Telkom Kenya says it is banking on the government to enforce the report on dominance in the telecoms sector to enable the loss-making operator to make money.
The firm Tuesday unveiled its new look, dropping the Orange brand and colours in favour of a new trading name, Telkom. The rebranding is backed by a new strategy that focuses on infrastructure and data service expansion.
The company, however, warned that the strategic shift could amount to little unless there are policy changes to ensure that the local telecoms market becomes competitive enough to facilitate the growth of smaller players.
“If we continue the way we have, then it would mean that we don’t make money and we will not be able to expand and we will not be sustainable,” said Telkom Kenya chairman Eddy Njoroge in Nairobi on Tuesday.
“There is need for scrutiny and consideration in the sector in order to ensure fair competition because the question we ask is how can investors get a return where a market is skewed?…We know the same is been addressed through the ministry and the authority, and we are waiting to see the results of the discussions which are ongoing,” he said.

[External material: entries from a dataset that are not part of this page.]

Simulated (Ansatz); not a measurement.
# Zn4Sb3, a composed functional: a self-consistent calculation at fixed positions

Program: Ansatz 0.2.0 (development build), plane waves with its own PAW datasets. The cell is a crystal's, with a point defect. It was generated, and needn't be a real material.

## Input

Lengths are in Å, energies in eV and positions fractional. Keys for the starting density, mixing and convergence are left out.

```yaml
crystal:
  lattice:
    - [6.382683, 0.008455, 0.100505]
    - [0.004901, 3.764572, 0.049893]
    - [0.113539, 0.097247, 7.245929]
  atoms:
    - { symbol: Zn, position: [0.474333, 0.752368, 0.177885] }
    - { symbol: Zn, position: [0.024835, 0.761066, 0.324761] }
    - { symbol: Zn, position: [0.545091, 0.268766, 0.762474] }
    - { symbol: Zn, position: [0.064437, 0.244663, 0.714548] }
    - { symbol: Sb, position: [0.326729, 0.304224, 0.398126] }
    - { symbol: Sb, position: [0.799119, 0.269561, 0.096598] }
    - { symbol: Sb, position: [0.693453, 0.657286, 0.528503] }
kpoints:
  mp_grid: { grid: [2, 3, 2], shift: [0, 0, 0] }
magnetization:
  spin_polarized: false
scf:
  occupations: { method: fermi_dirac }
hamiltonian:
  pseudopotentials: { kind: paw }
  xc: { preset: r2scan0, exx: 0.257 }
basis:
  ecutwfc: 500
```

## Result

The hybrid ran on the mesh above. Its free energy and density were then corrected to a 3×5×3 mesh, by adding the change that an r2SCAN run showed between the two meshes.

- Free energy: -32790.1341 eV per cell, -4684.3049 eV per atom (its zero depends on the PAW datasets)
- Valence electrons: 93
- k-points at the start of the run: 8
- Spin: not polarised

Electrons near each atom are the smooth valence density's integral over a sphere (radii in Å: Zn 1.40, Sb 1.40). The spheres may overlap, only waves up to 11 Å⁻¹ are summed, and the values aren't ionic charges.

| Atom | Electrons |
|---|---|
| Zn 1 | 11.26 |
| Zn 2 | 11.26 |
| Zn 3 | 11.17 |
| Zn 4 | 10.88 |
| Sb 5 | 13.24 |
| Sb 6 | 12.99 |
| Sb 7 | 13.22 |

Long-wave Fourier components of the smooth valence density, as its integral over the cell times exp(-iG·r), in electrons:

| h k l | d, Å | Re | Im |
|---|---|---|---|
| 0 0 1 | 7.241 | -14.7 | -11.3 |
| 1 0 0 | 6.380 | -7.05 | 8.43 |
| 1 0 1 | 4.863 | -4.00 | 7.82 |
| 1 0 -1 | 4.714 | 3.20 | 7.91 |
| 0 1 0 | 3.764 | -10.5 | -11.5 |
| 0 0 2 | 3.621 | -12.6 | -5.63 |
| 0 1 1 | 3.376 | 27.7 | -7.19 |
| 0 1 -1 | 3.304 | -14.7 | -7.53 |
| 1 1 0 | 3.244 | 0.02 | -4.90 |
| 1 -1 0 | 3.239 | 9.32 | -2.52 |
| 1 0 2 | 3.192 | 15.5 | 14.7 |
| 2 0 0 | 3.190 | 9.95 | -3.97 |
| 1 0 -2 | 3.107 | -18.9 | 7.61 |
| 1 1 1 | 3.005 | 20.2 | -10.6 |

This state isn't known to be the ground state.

Mr Njoroge said Telkom had made submissions on a study on the telecoms market, a draft copy of which had found Safaricom #ticker:SCOM to be a dominant player. The report did not, however, find Safaricom to have abused its dominance, which is ordinarily a pre-requisite for passing punitive measures against a dominant player.
“We were a sleeping giant. But in the last 12 months we’ve worked hard to turn around the business and to prepare for the future. Today the giant is awake,” said Telkom chief executive, Mr Aldo Mareuse.
Mr Mareuse said Telkom Kenya has a four-year growth plan although he declined to provide clear projections on when the company expects to return to profitability.
Telkom Kenya on Tuesday launched 4G data in nine towns, becoming the second Kenyan telco to offer the high speed Internet services.
The company is offering free WhatsApp services for a yet to be defined period and free 4G services for a month as it seeks to draw in new customers. Telkom Kenya also has a ‘Home Plan’ which offers discounted residential Internet services.
Shedding the Orange brand has been in the works since June last year when private equity firm Helios took up majority stake in Telkom Kenya.
Over the past one year, the company says it has injected Sh5 billion ($50 million) into the company, increasing its network coverage by nearly 50 per cent from 1,100 sites to 1,600 sites.